Ofcom favours co-regulatory approach with warnings to customers of VoB services at both the point of sale and the point of use about the limitations of such services, notably lack of access to 999. Ofcom wishes to have a dialogue with the industry. Such a dialogue should be assisted by the recent creation of an Internet Telephony Service Providers Association (ITSPA) co-ordinated by Kim Thesiger of Gossiptel.

The main regulatory issues around VoIP are as follows:

Financial Implications Of VoIP

Historically telecommunications has been about the growth in basic fixed telephony, a market that provided steady growth and profitability for many decades. In the UK, this has been a £7 billion market, so it has been fundamental to BT's survival as the major market player.

However, in the past 10-15 years, BT's volume growth and profitability have been severely challenged by a combination of ferocious competition, excess capacity and tough regulation. The latest challenge for the company has been the introduction of carrier pre-selection (CPS) which is beginning to bite heavily into the company's revenues - over 3 million customers have already been lost and the former regulator Ofcom expected 5 million to be lost by the end of 2004.

The switch to VoIP will further diminish the core revenues of traditional telcos like BT. VoIP customers will not pay by calls made, but instead pay a flat-rate charge for unlimited calls along the current model for broadband Internet. In the USA, the analysts UBS wrote in a November 2003 report entitled "Sayonara To Voice": "VoIP technology has the potential to do to wireline carriers what file sharing is doing to the recording industry", while Goldman Sachs said in July 2003: "Lost telecom revenues could reach the billions in a matter of years".

Consequently the whole basis on which tariff structures have traditionally rested could be swept away. Already there are tariff options which are not based on numbers of calls (such as BT Together). Within five years, telco customers will not buy lines or calls at all, but packages and bandwidth. Telcos increasingly will not sell calls as a stand-alone service; instead they will bundle calls into offerings which include narrowband or broadband Internet connection and other services such as firewall protection and security.

This will have enormous implications for how telcos market their products and account for their revenues. It will also affect regulatory controls, since market share will no longer be measurable by call volumes.

The challenge for the traditional carriers will be whether they stand aside from the technology and watch competitors offer VoIP and further reduce their revenues and market share or whether they themselves launch a VoIP service and in effect cannibalise their own revenues. In the short-term, the latter course would accelerate the decline in the core business but, in the medium term, it would drive their broadband business to new heights.

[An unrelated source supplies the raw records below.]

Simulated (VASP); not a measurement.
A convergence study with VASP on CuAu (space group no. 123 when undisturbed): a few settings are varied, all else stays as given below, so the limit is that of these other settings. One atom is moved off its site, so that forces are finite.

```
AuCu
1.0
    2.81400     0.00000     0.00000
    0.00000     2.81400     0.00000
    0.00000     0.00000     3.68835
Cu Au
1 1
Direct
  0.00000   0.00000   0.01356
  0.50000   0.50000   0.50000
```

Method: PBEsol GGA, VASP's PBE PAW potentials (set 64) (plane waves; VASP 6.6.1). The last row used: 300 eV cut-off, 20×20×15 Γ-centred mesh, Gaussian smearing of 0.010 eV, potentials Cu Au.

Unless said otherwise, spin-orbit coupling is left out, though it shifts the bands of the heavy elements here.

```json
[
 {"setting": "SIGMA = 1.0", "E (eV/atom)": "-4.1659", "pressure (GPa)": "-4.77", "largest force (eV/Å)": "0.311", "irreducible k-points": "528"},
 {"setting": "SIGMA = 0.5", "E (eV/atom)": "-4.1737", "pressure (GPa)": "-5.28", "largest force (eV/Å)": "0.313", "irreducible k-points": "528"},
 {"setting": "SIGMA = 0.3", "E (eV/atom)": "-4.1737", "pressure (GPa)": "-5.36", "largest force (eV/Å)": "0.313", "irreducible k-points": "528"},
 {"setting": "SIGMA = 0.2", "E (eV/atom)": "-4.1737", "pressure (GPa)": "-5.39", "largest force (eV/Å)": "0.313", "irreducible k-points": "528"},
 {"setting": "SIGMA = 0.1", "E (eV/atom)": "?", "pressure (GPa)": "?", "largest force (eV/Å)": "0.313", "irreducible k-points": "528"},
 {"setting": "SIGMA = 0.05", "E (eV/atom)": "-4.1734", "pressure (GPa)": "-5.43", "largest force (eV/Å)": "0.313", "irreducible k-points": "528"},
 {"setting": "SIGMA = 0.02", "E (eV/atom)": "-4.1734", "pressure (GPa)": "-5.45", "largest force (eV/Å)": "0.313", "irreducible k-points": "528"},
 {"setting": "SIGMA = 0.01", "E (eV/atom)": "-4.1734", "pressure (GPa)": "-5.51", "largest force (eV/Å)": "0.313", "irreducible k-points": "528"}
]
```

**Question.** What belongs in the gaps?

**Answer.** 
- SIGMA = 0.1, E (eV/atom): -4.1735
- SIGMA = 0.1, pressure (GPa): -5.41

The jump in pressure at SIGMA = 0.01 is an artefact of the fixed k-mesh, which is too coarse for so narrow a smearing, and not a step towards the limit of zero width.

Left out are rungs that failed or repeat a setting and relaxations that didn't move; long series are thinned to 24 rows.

In August 2003, NTT of Japan became the first incumbent carrier to launch a VoIP service which it did to business customers in competition with Yahoo BB. In October 2003, France Telecom announced that it would provide a VoIP service to business users.

A further challenge for BT - compared to many other (especially European) incumbents - is that it no longer owns a mobile network, having disposed of O2. Existing 2G and future 3G networks will remain stand-lone from New Generation Networks for some time, although 4G networks will be IP-compliant. Therefore VoIP competitors will not provide the same threat to mobile operators as to fixed-line operators. But, of course, BT does not have major mobile revenues to 'cushion' it from the loss of fixed-line revenues, although it has now teamed up with Vodafone to become a virtual mobile provider.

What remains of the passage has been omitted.